Hey, it’s just one night, it’s not like it’s forever
I just want to feel better
How many times have we looked for an escape route in order to “feel better”? The fine art of escaping takes many forms – we all have our vices and they seem be exascerbated by whatever is ailing us at the time. We ache to escape when things get tough – when we want to forget the pain in our lives. My childhood left little room for me to escape a situation I might have found hurtful or stressful – I read to escape. Books were my safety net and safe haven. However, adulthood opened up a Pandora’s box of escape methods. I went from very limited parameters to no parameters.
For a long time, I didn’t feel the need to push my escape boundaries – I nudged them a little, sure, but for several years I never full fledged sacked myself up against a wall. My first real grownup, big-girl, “I can do whatever I want” escape came in the winter of 2011. I had gotten some pretty unexpected and hurtful news from one of my best friends and suddenly, the idea of reading seemed very ten years old of me. I found myself in a blur of actions and feelings that landed me, alone, on the floor of my apartment. From cold to cold – a friend came and transported me from the cool linoleum of my kitchen to the cold and hard bathroom tile. It’s funny how we hit these walls with such force, yet we visit them again and again – no matter how badly they can make us feel.
So, once you find a boundary that doesn’t dull the pain anymore, you move on to the next one… and the next, then one above the last one, etc. We climb the rungs of the numb ladder in hopes to find something that will squelch the longing, the pain, the ache, or the empty forever. But, it’s not to be found. It’s a bottomless pit that begs to be filled. In those moments when alcohol numbs, drugs soothe, other people distract, sleep blankets, we are temporarily satiated. We forget – the line to the top of our empty gauge is full – until the escape stops. It comes to a hault. We learn to ride out the escape route for as long as we can – we stretch it as far as it will go and each route lasts a different time than another, so perhaps we combine our escape routes in hopes of creating one giant ride of oblivion.

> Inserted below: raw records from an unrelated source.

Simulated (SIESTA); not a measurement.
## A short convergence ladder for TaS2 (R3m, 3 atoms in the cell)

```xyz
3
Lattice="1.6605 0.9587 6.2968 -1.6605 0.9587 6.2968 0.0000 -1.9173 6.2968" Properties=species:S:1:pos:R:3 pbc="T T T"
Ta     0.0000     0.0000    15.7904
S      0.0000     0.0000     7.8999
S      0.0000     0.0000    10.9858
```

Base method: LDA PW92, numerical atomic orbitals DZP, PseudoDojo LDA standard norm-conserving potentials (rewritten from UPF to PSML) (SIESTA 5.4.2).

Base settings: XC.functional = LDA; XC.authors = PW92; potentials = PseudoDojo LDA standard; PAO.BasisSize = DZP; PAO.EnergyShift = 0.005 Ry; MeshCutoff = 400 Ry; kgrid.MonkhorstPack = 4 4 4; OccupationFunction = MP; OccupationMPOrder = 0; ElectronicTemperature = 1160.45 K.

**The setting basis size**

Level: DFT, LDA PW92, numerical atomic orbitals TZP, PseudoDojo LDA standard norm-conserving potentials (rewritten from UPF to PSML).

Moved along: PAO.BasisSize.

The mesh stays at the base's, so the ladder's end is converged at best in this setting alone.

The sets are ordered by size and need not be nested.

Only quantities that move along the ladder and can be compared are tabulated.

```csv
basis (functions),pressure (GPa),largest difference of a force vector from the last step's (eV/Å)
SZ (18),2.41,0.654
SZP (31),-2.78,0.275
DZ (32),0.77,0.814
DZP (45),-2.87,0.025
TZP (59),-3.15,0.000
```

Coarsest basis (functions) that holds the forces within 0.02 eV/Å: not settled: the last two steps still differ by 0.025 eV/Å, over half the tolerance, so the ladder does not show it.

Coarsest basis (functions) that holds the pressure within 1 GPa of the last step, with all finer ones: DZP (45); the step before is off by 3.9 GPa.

The thing is – we can never escape. We try and perhaps for a time we are transported to a place where we forget, temporarily, or our wounds are salved. But, unless we are willing to make peace with whatever is causing us to run toward escaping, we will never truly be free. In more recent times, I found myself trying to get out of town for a couple of days when I was going through something that shot up my “escape” flag. After doing this a couple of times, I realized I was missing out on really wonderful moments with friends and family and myself because I was still consumed with what I was trying to escape. It almost felt like a burden because I was so entwined in my own feelings I failed to notice so many things. When I started to change my attitude and stopped using things I loved as ways of escape – traveling, people, the ocassional glass of wine – I enjoyed them for what they were and how they enriched my life, not how they could be used to duct tape the broken pieces of me together.
I’m still learning how to “cope” with life as an adult – I still nudge my boundaries and I’m still tempted to flee. But, I am getting better at being a little bit more gentle with myself and allowing those feelings and emotions, no matter how negative or painful, to exist and be with me until it is their time to pack up and move on. I don’t use experiences or people or things I enjoy to be bandaids for emotional craters that are far too deep for them to cover. Running away from those feelings only seems to make them more eager to stay. Every experience is a lesson – trying to block it out can cause us to miss out on something that in the end could be more beautiful and powerful than we ever imagined.